This is the mail archive of the
mailing list for the GCC project.
Re: [PATCH] improved algorithm for gcc/expmed.c::choose_multiplier()
- From: Roger Sayle <roger at eyesopen dot com>
- To: Denis Vlasenko <vda dot linux at googlemail dot com>
- Cc: gcc at gcc dot gnu dot org
- Date: Wed, 2 Aug 2006 22:55:38 -0600 (MDT)
- Subject: Re: [PATCH] improved algorithm for gcc/expmed.c::choose_multiplier()
On Mon, 31 Jul 2006, Jim Wilson wrote:
> At the moment, there is probably no one who understands this code as
> well as you do, so you may not get much help from others.
In my defence, I'm struggling to get up to speed with all of the
issues. The first and obvious comments are that patches should be
submitted to email@example.com rather than firstname.lastname@example.org,
we're currently in stage 3, which is a code freeze for regression
fixes, and therefore missed optimization improvements such as yours
can't be committed until gcc 4.2 has branched, which means reviewers
tend not to review complex patches until then, and finally you really
should take a look at GCC's coding standards documentation as
the formatting of your submission is just all wrong.

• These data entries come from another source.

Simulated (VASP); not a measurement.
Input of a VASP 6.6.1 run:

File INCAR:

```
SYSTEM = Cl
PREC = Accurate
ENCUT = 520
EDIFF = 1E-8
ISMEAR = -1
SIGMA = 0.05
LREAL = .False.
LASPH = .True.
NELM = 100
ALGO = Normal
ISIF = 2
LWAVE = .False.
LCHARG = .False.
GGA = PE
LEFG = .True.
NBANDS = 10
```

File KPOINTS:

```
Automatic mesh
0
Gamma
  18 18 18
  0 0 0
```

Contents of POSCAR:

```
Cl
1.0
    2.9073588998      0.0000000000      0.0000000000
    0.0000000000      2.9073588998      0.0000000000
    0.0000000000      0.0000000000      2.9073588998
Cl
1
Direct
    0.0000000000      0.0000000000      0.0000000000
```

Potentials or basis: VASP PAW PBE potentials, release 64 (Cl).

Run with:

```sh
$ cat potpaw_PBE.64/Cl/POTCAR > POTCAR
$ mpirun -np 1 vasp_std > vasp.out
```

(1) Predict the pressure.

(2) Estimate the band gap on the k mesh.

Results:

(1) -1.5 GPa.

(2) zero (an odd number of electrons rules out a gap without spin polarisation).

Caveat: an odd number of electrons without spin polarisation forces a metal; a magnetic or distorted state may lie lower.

In the meantime, however, I have been running your example code,
and it does indeed find better correct multipliers than the algorithm
currently used by GCC.
As mentioned by Jim, the current GCC algorithm is based upon the
paper by Torbjorn Granlund and Peter Montgomery, "Division by
Invariant Integers using Multiplication", PLDI-94.
Another excellent reference describing division by integer constant
algorithms is Henry S. Warren Jr.'s "Hacker's Delight", Addision-Wesley
The strange thing is that all three of GCC, the paper and the book
agree on the a preferred multiplier, which differs from the one
selected by your code. Following through both sets of correctness
proofs is tedious, but it looks like Granlund's work attempts to
find multipliers whose residual error is less than 1/n, which is
sufficient by not necessary. Your code relies on round to zero
semantics of truncating division, so that provided the residual is
less than 1, we'll always truncate to the correct result.
One issue is that Grunlund's derivation starts with signed division
and is then extended/tweaked to handle unsigned division. Your
work on the other hand, starts its derivation with unsigned division.
So currently I'm trying to find the catch. For which divisions
are 33-bit operations required. Your proof looks reasonable and
the code does the correct thing for the divisions in your examples,
though the coding style issues prevent it being used in the compiler
without being cleaned up. There's also a return clause where it gives
up after failing to find a suitable multiplier, where falling back
to the exisiting code might be a better compromise. I've not played
with your algorithm enough to determine how often it triggers.
Congratulations for the impressive work! You'll forgive me if it
takes a while to understand why your method is better than previous
works, i.e. what it is they overlooked (or that you've overlooked).
To be honest all this discrete math makes my head hurt. Indeed,
when its appreciated that its not the smallest multiplier that we'd
prefer, but the cheapest (using shifts/adds etc...) and that
choose_multiplier is potentially intertwined with synth_mult, the
world starts spinning and I need to reach for the headache tablets.